New reaction pathway discovered

A novel chemical reaction pathway on titanium dioxide (TiO2), a useful photocatalytic material, has been successfully demonstrated by manipulating an atomic defect using the probe of a scanning tunneling microscope (STM). The new reaction mechanism is based around an applied electric field, which reduces the width of the reaction barrier, allowing hydrogen atoms to tunnel away from the surface.

As the action could lead to the manipulation of the atomic-scale transport channels of hydrogen, there could be many applications for such a mechanism, particularly in future approaches to hydrogen storage (or transport), with hydrogen is being seen as a clean and renewable alternative to the use of hydrocarbons, and also in the design of nanoscale switching devices.
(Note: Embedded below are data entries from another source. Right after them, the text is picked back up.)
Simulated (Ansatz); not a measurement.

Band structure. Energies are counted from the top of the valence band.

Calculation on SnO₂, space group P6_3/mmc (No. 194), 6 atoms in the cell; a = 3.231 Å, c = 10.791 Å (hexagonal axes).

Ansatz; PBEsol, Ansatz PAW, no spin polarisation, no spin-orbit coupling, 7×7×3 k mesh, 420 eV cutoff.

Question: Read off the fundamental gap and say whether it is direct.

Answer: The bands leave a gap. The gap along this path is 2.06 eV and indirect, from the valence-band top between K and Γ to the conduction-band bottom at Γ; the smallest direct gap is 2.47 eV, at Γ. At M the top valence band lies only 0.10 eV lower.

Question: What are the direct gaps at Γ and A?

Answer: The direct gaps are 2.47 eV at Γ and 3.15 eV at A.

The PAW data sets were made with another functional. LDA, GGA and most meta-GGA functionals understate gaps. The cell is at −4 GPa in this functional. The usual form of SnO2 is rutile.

“The new reaction pathway could be exploited in nanoscale switching devices and hydrogen storage technology."Taketoshi Minato

The study, published in ACS Nano [Minato et al. ACS Nano (2015) DOI: 10.1021/acsnano.5b01607], by a team, from Tohoku University, RIKEN, the University of Tokyo, Chiba University and University College London, used STM to directly visualize single hydrogen ions, a common atomic defect on TiO2. The approach allowed the surface structure of a solid surface to be observed on an atomic scale, achieved by scanning a sharp probe across the surface and then monitoring the tunneling current.

They managed to desorb individual hydrogen ions from the surface by using the STM probe to apply electrical pulses to the hydrogen. In addition to injecting electrons into the sample, the pulse produces an electric field that, rather than facilitating desorption by reducing the barrier height, causes a reduction in its width, which, when coupled with the electron excitation induced by the STM tip, leads to the tunneling desorption of the hydrogen.

The team had previously explored the reaction mechanism of single molecules on metals by using STM, and realized the technique could be applied for the manipulation of defects on TiO2. As lead author Taketoshi Minato said, “The new reaction pathway could be exploited in nanoscale switching devices and hydrogen storage technology. For instance, electric fields could be used to extract hydrogen from a TiO2-based storage device”.

The approach could be applied to the manipulation of other defects, such as hydrogen defects on other oxides, which this reaction pathway could be valid. However, for the mechanism to also facilitate hydrogen storage its applicability for a macro-scale reaction needs to be investigated; and to establish its potential as a switching device, the performance of the reaction in terms of factors such as speed, conversion efficiency and cyclability should be assessed.